PandasOnPythonDataframe#

The class is specific implementation of PandasDataframe for Python execution engine. It serves as an intermediate level between PandasQueryCompiler and PandasOnPythonDataframePartitionManager.

Public API#

class modin.core.execution.python.implementations.pandas_on_python.dataframe.dataframe.PandasOnPythonDataframe(partitions, index=None, columns=None, row_lengths=None, column_widths=None, dtypes=None)#

Class for dataframes with pandas storage format and Python engine.

PandasOnPythonDataframe doesn’t implement any specific interfaces, all functionality is inherited from the PandasDataframe class.

Parameters:
  • partitions (np.ndarray) – A 2D NumPy array of partitions.

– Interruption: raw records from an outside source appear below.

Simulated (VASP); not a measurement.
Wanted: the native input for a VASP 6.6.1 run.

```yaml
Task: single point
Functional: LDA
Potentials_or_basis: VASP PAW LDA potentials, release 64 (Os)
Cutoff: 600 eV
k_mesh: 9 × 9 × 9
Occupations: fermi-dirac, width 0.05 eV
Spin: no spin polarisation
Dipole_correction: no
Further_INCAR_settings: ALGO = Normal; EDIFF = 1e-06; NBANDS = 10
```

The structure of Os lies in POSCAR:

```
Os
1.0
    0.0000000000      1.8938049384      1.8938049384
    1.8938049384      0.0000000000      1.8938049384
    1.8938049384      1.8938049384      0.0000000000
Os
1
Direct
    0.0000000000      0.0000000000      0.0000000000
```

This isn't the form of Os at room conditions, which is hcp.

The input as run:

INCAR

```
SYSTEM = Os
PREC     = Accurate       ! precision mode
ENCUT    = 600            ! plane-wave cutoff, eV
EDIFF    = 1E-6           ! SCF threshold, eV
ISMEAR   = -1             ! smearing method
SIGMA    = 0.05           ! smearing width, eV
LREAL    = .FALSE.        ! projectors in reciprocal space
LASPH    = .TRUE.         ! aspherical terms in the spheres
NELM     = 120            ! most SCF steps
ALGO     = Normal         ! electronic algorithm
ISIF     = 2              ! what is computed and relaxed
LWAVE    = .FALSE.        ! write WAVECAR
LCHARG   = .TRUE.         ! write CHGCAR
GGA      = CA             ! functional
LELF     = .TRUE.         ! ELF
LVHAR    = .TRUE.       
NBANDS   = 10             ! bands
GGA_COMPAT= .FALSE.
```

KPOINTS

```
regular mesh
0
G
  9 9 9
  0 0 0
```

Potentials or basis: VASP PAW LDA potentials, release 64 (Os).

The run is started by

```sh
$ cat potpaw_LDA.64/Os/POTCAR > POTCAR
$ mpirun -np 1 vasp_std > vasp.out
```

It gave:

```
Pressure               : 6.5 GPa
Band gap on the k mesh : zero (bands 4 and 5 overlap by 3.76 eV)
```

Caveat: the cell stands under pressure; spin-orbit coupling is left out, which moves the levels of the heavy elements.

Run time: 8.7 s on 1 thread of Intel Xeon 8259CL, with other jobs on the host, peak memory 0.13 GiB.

  • index (sequence) – The index for the dataframe. Converted to a pandas.Index.

  • columns (sequence) – The columns object for the dataframe. Converted to a pandas.Index.

  • row_lengths (list, optional) – The length of each partition in the rows. The “height” of each of the block partitions. Is computed if not provided.

  • column_widths (list, optional) – The width of each partition in the columns. The “width” of each of the block partitions. Is computed if not provided.

  • dtypes (pandas.Series, optional) – The data types for the dataframe columns.